We've talked for a month or so now about how much of an inexact science the NFL Draft is and how hard it is for scouts to project the success or failure of college prospects. With that in mind, I went back and looked at ten years of draft history looking specifically at the first ten picks each year. I chose the top ten because these guys should end up, in theory, being the most productive player at the next level plus the fact that analyzing the entire first round or some other sample size would take considerably more time.

For the sake of simplicity I chose the bar of success as having been to a single Pro Bowl. I know that's not a perfect system but for the most part it's fair to every player and removes any chance for bias on my part. I also started with the 2004 draft, so that every player has had at least four seasons to establish themselves. So before you read on, imagine that you're a GM with a top 10 pick in any given year. What percentage do you think you have a picking a guy who will play in at least one Pro Bowl?

First some raw stats on the first ten picks from 1995 through 2004 (100 total picks):

Positions Most Frequently Drafted: WR with 18; QB & DE tied with 14; CB with 11; and RB & OT tied with 10

Colleges Most Heavily Represented: Florida State with 7; Miami, Ohio State, Penn State, and Texas each had 6 picks

Teams With Most Top 10 Picks: Cincinnati, Baltimore and Arizona each had 7 top ten picks in the past ten years and Baltimore had two top tens in 2000

Players yet to reach a single Pro Bowl: 49 of 100

Players who have played in one Pro Bow:  17

Players who have played in more than one Pro-Bowl:  34

Obviously there are some guys included in the 49 who will make a Pro Bowl sometime in their career. Guys like Plaxico and Eli come to mind, but there are plenty of guys who made a Pro Bowl whose careers can hardly be called a success (David Boston and Koren Robinson). As the years unfold though in the future, I would imagine that the trend would remain relatively the same. I originally thought after looking at the data that it would be reasonable to assume that the older the draft, the more players from that draft would get at least a single Pro Bowl. Much to my surprise though, two of the worst years for players yet to be selected were in 1995 and in 1998 (each year had 6 players). The 2002 top ten has been the worst so far with seven players yet to reach Pro Bowl status, while the best draft has been the infamous 1999 draft that included Tim Couch and Akili Smith. In total only 3 players failed to reach a PB.

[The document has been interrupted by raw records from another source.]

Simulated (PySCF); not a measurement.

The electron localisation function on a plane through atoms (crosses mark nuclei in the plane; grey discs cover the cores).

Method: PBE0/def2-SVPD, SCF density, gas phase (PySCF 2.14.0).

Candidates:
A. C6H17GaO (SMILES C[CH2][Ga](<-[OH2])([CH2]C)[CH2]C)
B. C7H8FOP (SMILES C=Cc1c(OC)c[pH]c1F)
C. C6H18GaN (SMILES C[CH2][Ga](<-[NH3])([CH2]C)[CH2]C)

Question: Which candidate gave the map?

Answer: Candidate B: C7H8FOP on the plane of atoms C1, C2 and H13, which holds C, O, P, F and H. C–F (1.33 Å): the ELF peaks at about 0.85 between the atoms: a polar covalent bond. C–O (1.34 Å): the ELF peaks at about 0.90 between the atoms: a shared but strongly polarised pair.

As far as the Steelers are concerned, they've only picked in the top ten once during this time period, selecting Plaxico Burress. He is no doubt a quality receiver but he's yet to make a Pro Bowl during his eight year career despite topping 1,000 yards 4 times and snagging double digit touchdowns twice. The Steelers picks over these ten years have averaged aroud the 20th overall and they have selected just four players that made the Pro Bowl so far in their career. The list of non-PB players includes Kendall Simmons, Plax, Troy Edwards, Chad Scott, Jamain Stephens, and Mark Bruener.  

All in all, if NFL scouts and coaches can't pick a quality player in a top 10 pick how are we supposed to have any idea? Well that's the beauty of the draft. April 28th you can expect to hear every single team say something along the lines of 'we got exactly who we wanted' or 'we filled many important needs' and my personal favorite 'we got the guys who will ensure the sucess of this franchise for years to come.' The truth is though only time will tell.